LEE: Have you ever brought an atmosphere to the band and then they have taken the song in a completely different direction, to the point where their version was an improvement on what you originally intended?

SUKIE: Not yet – maybe that will happen, but not yet. I don’t know if that is because I haven’t allowed it, but there’s a reason this band is called Madam! (Laughs).

LEE: “The Snake” – your interpretation of Al Wilson’s original. Was it your idea to change the arrangement in that way – and what made you take it from it’s Northern Soul base to something quite sinister?

SUKIE: I think it’s sinister – that’s a really good word for it. It’s a song that I really, really love. There are about ten songs in the world that make me respond in a kind of hysterical joyous way, I guess. I was talking to someone the other day and saying that “White Rabbit”  by Jefferson Airplane was one that made me go “Wahey! What’s That? Play It Again!” – and his version of “The Snake” always made me do that. Thinking about what a song it was – maybe the writer didn’t mean it to be like that and I wondered what it would be like. That is more what I think my background as an actor means – that I might have approached the lyric as a kind of poem that wasn’t served in the right way. Musically the original is fucking faultless – it’s just brilliant.

LEE: Don’t mean to sound gushy but I prefer your version.

SUKIE: That’s ridiculous! But they sound like two different songs now. I wish the writers would have heard our song (composer Oscar Brown Junior died in 2005, Al Wilson in 2008) – I don’t know whether it would have pleased them. But thank you that’s a lovely thing to say!

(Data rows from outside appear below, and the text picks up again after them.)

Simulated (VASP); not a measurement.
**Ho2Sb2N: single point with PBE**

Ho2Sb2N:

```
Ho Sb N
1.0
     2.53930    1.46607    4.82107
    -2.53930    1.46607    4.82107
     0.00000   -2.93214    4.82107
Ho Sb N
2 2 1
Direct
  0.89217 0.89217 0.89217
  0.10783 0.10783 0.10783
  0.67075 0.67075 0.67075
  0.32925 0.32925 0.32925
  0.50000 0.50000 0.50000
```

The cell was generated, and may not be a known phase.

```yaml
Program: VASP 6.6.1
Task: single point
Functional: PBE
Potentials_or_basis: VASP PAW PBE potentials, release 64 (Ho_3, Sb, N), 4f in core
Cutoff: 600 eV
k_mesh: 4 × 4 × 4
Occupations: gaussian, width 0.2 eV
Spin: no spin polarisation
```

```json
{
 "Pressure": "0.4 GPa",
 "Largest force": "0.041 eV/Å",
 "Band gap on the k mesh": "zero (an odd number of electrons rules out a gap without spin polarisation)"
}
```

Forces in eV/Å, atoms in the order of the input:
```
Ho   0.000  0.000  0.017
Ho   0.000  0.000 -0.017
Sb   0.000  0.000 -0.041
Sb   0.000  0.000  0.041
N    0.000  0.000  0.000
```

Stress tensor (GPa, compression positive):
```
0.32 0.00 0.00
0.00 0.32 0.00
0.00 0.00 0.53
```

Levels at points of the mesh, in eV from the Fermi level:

LEE: The other song I thought was extremely sinister was “Cover The Ground” – but then I wondered if it was a metaphor for baring your soul through your art.

SUKIE: Thank you for that, but I think it’s just as brutal as you think it is! Somebody was saying the other day they wanted to do a really nice promo for it in this Victorian lecture theatre for surgeries – near Southwark there’s this preserved amphitheatre – and they said – “It’s about someone bearing their guts” – and I replied “No – it’s about someone having their guts spilt!” I’ve been listening to a lot of CocoRosie and I was trying to write something before my bass player was coming round to rehearse. I was playing this song, trying to make it sound cute - and I said “I think I’ve got this” and I played “Cover The Ground” to him. It wouldn’t have lasted if it wasn’t for him saying “It’s horrible! It’s brilliant!” No, it isn’t a metaphor.

LEE: What did you bring to the table as per any music you may have been listening to prior to the album? Any particular styles, singers that may have come into your head when you were thinking of the arrangements? 

SUKIE: No, and I’ve realised that’s what I don’t do what a lot of other people do – they bring to their musicians as a shortcut – “it should sound like this band” – I don’t.  I’ve got a right answer in my head – is that true? Was I listening to anything specific? I don’t think I was. I’ve got things I listen to and what I think are magical and things that make me feel brave enough to do what I want to do. Like a Phil Spector song where there’s an extraordinarily stupid sound of seagulls or something.  That actually sounds pretty amazing- but I haven’t got music that I reference while I’m ready.

LEE: A lot of musicians – the music they record doesn’t necessarily tally with the music they listen to day to day.

SUKIE: No that’s true. I don’t particularly listen to anything that sounds like us. I listen to a lot of the Pixies over and over again because I think they’re outstandingly inspiring. I listen to Fever Ray – I think she’s brilliant, that girl from The Knife. You hear in her all these things you’re not meant to like – like “Addicted To Love” (Robert Palmer) – you can hear she’s totally nicked rhythm tracks – and Kanye West. I read an interview where she said she liked all these people and I heard it in her music – aha! It’s her little secret. I was listening to Serafina Steer who writes music on a harp. I’ve been trying to educate myself into more sleazy sound because I do want that for my band – but I’m stymied a bit because I play a nylon string guitar. Not stymied, but I sometimes want a guitar chord change or something a bit more dirty or riffy and I don’t play it like that. So I’ve been trying to write on the bass now because it’s easier for me to recreate – I’ve been trying to learn some of the bass lines from The Gun Club – I thought they were geniuses.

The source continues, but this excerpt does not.